AMSTERDAM (Reuters) -- The Yugoslavia war crimes tribunal in The Hague has granted a request for the early release of former Bosnian Serb President Biljana Plavsic after serving two-thirds of an 11-year sentence for war crimes.
Plavsic was convicted in February 2003 of persecuting Bosnian Muslims in the 1992-95 Bosnian war, but will have served two-thirds of her sentence in October, making her eligible for parole under laws in Sweden, where she is being detained.
Judge Patrick Robinson at the International Criminal Tribunal for the former Yugoslavia said that Plavsic should be granted early release as she is entitled to under Swedish law, "notwithstanding the gravity of her crimes."

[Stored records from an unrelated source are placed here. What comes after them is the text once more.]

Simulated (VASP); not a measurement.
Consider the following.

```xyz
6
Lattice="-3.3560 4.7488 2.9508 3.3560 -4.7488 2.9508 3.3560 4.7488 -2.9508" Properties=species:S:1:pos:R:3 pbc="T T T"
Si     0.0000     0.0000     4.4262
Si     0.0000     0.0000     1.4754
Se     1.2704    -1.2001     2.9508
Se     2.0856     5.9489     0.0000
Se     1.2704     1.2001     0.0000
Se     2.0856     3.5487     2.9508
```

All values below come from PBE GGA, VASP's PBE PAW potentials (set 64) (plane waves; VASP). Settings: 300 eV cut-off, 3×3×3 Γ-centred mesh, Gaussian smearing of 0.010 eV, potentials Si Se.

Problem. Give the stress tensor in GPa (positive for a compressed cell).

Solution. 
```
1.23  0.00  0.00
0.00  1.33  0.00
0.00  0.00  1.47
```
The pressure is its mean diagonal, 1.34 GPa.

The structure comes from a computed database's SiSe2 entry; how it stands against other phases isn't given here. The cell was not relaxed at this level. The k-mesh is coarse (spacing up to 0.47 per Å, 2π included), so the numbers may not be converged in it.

Persons convicted at the ICTY do not serve their sentence at the Hague-based tribunal's detention unit as it is not a penitentiary. They are instead transferred to a prison outside of the Netherlands to serve their time.
Plavsic had been one of three members of Presidency of the Serbian Republic, headed by Radovan Karadzic, who is due to go on trial at the tribunal in October on 11 counts of war crimes and crimes against humanity, including genocide at Srebrenica.
She pleaded guilty at her trial to persecutions on political, racial, and religious grounds by "inviting paramilitaries from Serbia to assist Bosnian Serb forces in effecting ethnic separation by force."
As part of the plea bargaining, charges of genocide, extermination and murder were stripped from her indictment.